NWA LETTERS

Sen. Cotton’s immigration change no solution

It was with dismay I read Sen. Tom Cotton’s proposed legislation, which he has chosen to call the Reforming American Immigration for Strong Employment (RAISE) Act.

In the one-page summary of this act, Cotton identifies legal immigration of unskilled labor to the United States as a problem, noting that only one in 15 immigrants arrives on a “skills-based” visa.

Annually, the United States issues at most 85,000 H-1B visas to skilled professionals. In recent years, the number of applications for these visas has far outstripped this number, reaching 236,000 for last April’s lottery. One could easily increase the proportion of skilled immigrants reaching the United States simply by adjusting the number of H-1B visas upward to more accurately meet the demand. With the RAISE Act, Cotton has taken a different tack.

Cotton argues legal immigration has been a “major factor in the downward pressure on the wages of working Americans.” While I share the concern for falling wage levels, I have strong doubts Cotton’s proposal will do anything to ameliorate the problem. His solution is to cut legal immigration in half, denying entry to 637,960 people in the first year. I fail to see how this will have much of an effect on the labor market when the U.S. labor force is approaching 160 million people. Will a 0.4 percent shift in either direction truly have a discernible effect on wages?

Beyond the economic issues is the issue of immigration itself.

It is inarguable this country has historically had a fraught relationship with immigration and immigrants. Time and again there have been native-born Americans who have argued that, while immigrants have proven to be an asset to the republic in the past, this current group is different and their numbers must be curtailed, be they Chinese, Irish, Germans, Italians, Jews, Japanese, Poles, Cubans, Vietnamese, etc. They do not share our values and will alter our nation for the worse, and even attack us from within, or so the argument goes. Time and again these people have been proven wrong. The RAISE Act, sadly, appears to be of a piece with similar efforts to curb immigration that came before.

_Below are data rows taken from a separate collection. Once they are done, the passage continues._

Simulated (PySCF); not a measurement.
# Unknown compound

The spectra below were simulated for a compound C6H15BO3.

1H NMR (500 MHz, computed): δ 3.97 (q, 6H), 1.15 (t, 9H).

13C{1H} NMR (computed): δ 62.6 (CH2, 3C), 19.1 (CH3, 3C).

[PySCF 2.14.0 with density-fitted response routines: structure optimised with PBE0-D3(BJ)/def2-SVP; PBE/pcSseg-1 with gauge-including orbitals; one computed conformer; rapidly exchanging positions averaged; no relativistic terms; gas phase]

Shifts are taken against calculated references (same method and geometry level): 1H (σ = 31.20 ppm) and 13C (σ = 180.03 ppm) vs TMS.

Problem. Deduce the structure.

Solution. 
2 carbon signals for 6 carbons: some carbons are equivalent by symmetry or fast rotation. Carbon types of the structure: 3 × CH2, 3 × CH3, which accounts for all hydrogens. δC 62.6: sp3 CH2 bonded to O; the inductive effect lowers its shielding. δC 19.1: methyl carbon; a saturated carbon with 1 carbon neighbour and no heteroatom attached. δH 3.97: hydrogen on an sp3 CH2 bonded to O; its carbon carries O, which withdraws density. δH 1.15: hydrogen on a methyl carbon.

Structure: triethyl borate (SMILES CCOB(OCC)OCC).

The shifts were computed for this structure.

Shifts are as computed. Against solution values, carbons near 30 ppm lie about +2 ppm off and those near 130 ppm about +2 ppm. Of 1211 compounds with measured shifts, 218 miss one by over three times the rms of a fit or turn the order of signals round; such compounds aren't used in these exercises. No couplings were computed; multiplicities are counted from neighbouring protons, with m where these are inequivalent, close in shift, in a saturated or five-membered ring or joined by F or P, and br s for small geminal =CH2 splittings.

Cotton is right to complain about our current system of immigration, which can be arbitrary and can fail in its stated purpose, but just as a doctor does not fix an ankle sprain by amputating the leg, simply cutting away the visa lottery is hardly a “reform.” Further, an artificial cap on the number of refugees admitted, tied to 13-year historical averages rather than current humanitarian need, appears on its face to be no less arbitrary than the programs Cotton criticizes.

Will we continue to be as a city upon a hill, a beacon of hope for those fleeing oppression the world over, or shall we bar the doors? We, as a nation, are at our best when we keep our doors open to anyone with the will and the heart to get here. I urge Sen. Cotton to reconsider this legislation.